"Empire" actor Jussie Smollett, rear center, leaves Cook County jail following his release in Chicago, Feb. 21, 2019.
"Empire" actor Jussie Smollett, rear center, leaves Cook County jail following his release in Chicago, Feb. 21, 2019.

U.S. actor Jussie Smollett was released from jail Thursday, after posting bond that was set at $100,000.

The actor appeared in court in Chicago, Illinois, where the judge set bond and demanded he surrender his passport before being released from custody. Smollett and members of his family left the courthouse surrounded by a swarm of reporters, but offered no comment.

Police said Smollett turned himself in around 5 a.m. Thursday, after the Chicago police department announced charges against him of felony disorderly conduct and making a false police report.

WATCH: Actor Charged With Filing False Report

?The 36-year-old black openly-gay actor on the U.S. television drama Empire created a social media storm last month when he told police on Jan. 29 that two apparent supporters of U.S. President Donald Trump had struck him, put a noose around his neck and poured bleach over him after he visited a Chicago sandwich shop.

In a tweet Thursday, Trump denounced Smollett. "What about MAGA and the tens of millions of people you insulted with your racist and dangerous comments!?" he said, referring to his 2016 campaign slogan "Make America Great Again."

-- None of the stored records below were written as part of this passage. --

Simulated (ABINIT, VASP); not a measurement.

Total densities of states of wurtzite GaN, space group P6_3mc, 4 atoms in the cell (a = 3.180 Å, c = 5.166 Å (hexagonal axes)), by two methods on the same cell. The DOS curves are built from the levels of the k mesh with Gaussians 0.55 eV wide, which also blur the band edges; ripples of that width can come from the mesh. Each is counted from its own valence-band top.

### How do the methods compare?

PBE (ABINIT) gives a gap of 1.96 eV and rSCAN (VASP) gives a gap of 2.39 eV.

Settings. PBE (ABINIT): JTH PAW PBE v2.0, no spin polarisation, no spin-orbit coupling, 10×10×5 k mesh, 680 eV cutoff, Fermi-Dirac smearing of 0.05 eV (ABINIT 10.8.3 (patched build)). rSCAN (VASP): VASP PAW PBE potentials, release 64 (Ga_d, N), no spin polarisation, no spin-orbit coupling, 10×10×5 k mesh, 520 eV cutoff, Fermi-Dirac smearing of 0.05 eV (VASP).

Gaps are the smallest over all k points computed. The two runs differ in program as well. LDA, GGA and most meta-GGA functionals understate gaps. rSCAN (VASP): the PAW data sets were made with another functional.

Smollett received an outpouring of support from celebrities and lawmakers, but police immediately found inconsistencies in the actor's story.

As part of a three-week investigation, police say they examined security cameras located throughout the area where the alleged attack occurred. Police brought in two brothers for questioning, but they were released after two days and were no longer considered suspects. Police said Smollett paid the brothers $3,500 to stage the attack.

A Feb. 21, 2019 booking photo released by Chicago
A Feb. 21, 2019 booking photo released by Chicago Police Department shows 'Empire' actor Jussie Smollett, who turned himself in for making a false police report.

At a news conference Thursday, Chicago police Superintendent Eddie Johnson told reporters that police believe Smollett faked the attack as a publicity stunt because he was dissatisfied with his salary.

Johnson did not hide his contempt for Smollett's alleged actions:

"Why would anyone, especially an African-American man, use the symbolism of a noose to make false accusations? How could someone look at the hate and suffering associated with that symbol and see an opportunity to manipulate that symbol to further his own profile? How can an individual who's been embraced by the city of Chicago, turn around and slap everyone in this city in the face by making these false claims?"

Johnson called the actor's alleged deception a scar that Chicago didn't deserve. He said absolute justice would be for Smollett to admit what he did and apologize to the city of Chicago.

Smollett has not yet entered a plea. The charge against him carries a penalty of up to three years in prison, though former Cook County prosecutor Andrew Weisberg told The Associated Press news agency that judges rarely throw defendants in prison for making false reports, opting instead to place them on probation.